4. Redundancy and Replication for Spot Fleets Advanced

Surviving a single preemption is the baseline; a real spot fleet must survive correlated preemptions, because the provider often reclaims many instances of the same type in one region at once. Three strategies reduce that exposure. The first is diversification: spread the fleet across instance types, availability zones, and sometimes regions, so that a reclaim event hits only a slice of the workers rather than all of them. The second is a small on-demand or reserved core: run the rendezvous coordinator, the checkpoint metadata, and perhaps one replica of each critical shard on stable capacity, so the job retains a backbone that no spot reclaim can remove. The third is parameter replication: in sharded training, keep each optimizer-state shard on at least two workers so that losing one does not lose the only copy, the same redundancy idea that parameter servers used in Chapter 11, now applied to spot survivability rather than load balancing.

Replication trades capacity for resilience, and the right amount depends on the same preemption rate that drives the checkpoint interval. At low preemption rates, checkpointing alone is enough and replication is wasted capacity. At high rates, the redo tax from Output 18.6.2 grows so fast that holding a redundant copy of critical state, ready to take over instantly without a checkpoint restore, is cheaper than repeatedly re-doing lost work. The decision of where on that spectrum a job sits is itself a scheduling and placement problem, the cost-aware and preemption-aware scheduling that the scaling-efficiency models of Section 3.9 let you reason about quantitatively.

Research Frontier: Training Over Volatile and Geo-Distributed Capacity (2024 to 2026)

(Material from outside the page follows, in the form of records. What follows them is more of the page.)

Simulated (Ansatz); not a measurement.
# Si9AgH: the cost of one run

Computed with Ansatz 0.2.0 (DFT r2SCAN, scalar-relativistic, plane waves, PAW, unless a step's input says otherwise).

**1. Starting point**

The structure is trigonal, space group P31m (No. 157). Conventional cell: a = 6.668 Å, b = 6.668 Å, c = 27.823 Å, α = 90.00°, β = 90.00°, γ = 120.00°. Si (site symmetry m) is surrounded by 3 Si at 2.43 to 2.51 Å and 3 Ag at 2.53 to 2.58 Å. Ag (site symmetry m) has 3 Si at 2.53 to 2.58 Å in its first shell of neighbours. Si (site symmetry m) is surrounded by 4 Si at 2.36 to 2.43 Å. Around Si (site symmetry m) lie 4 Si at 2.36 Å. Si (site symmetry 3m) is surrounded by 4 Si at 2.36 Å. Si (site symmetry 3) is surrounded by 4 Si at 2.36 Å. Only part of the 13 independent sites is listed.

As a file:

The hardest version of spot training drops the assumption of a fast, reliable interconnect entirely. Local-update schemes in the DiLoCo lineage (Douillard et al., 2024) let workers take hundreds of steps between synchronizations, which makes a preemption cost at most one local-update window and tolerates capacity that comes and goes across data centers; follow-on work pushes this toward asynchronous and streaming variants so a returning worker contributes without stalling the group. In parallel, 2024 to 2026 systems work has produced spot-native training frameworks that treat preemption as the common case rather than the exception, combining redundant in-memory model copies with fast peer-to-peer recovery so a reclaimed worker is replaced from a neighbor's RAM in seconds instead of from object storage in minutes (the Oobleck and Bamboo lines of pipeline-parallel resilience). The common thread is that lowering both the communication frequency and the recovery cost moves the break-even of Output 18.6.2 far to the right, turning deeply discounted but highly volatile capacity into viable training fleets. We develop the communication-frequency side of this with the optimization machinery of Chapter 10.

Thesis Thread: Cheap Scale-Out Is Bought With Fault Tolerance, Not Hardware

Spot training is the clearest case in the book where the scale-out thesis pays a literal dividend. You do not buy more capability by renting a bigger, more reliable machine; you buy it by spreading the work across many cheap, unreliable machines and engineering the system to not care when some of them vanish. The all-reduce that Chapter 15 made exact, the elastic rendezvous of Section 18.4, and the checkpoints of Section 18.2 compose into a job that treats preemption as routine. The discount is the market's way of pricing the fault tolerance you supply, and a team that has internalized this chapter collects it.

Library Shortcut: TorchElastic Plus a Cloud Termination Watcher

The emergency-checkpoint plumbing of Code 18.6.1 and the elastic reconfiguration it hands off to are almost entirely provided for you. PyTorch's torchrun (TorchElastic) already runs a rendezvous that tolerates workers joining and leaving and restarts only the affected group; you supply a load-and-save hook and a watcher that converts the cloud's preemption signal into a graceful exit:

# Launch: torchrun --nnodes=1:8 --max-restarts=100 --rdzv-backend=c10d train.py
import torch.distributed as dist
from torch.distributed.elastic.agent.server.api import WorkerState

def on_cloud_preemption_notice():       # called by your metadata-endpoint watcher
    save_checkpoint(model, optim, step) # one durable snapshot
    dist.destroy_process_group()        # leave cleanly; TorchElastic reforms the group
    raise SystemExit(0)                 # exit before the instance is killed

Code 18.6.3: Spot survivability with TorchElastic. The roughly forty lines of handler, rendezvous, and reconfiguration logic from this chapter collapse to a launch flag (--nnodes=1:8 for an elastic range) plus a short watcher; TorchElastic handles the membership change and restart-from-checkpoint, and you provide only the save hook and the preemption-signal bridge.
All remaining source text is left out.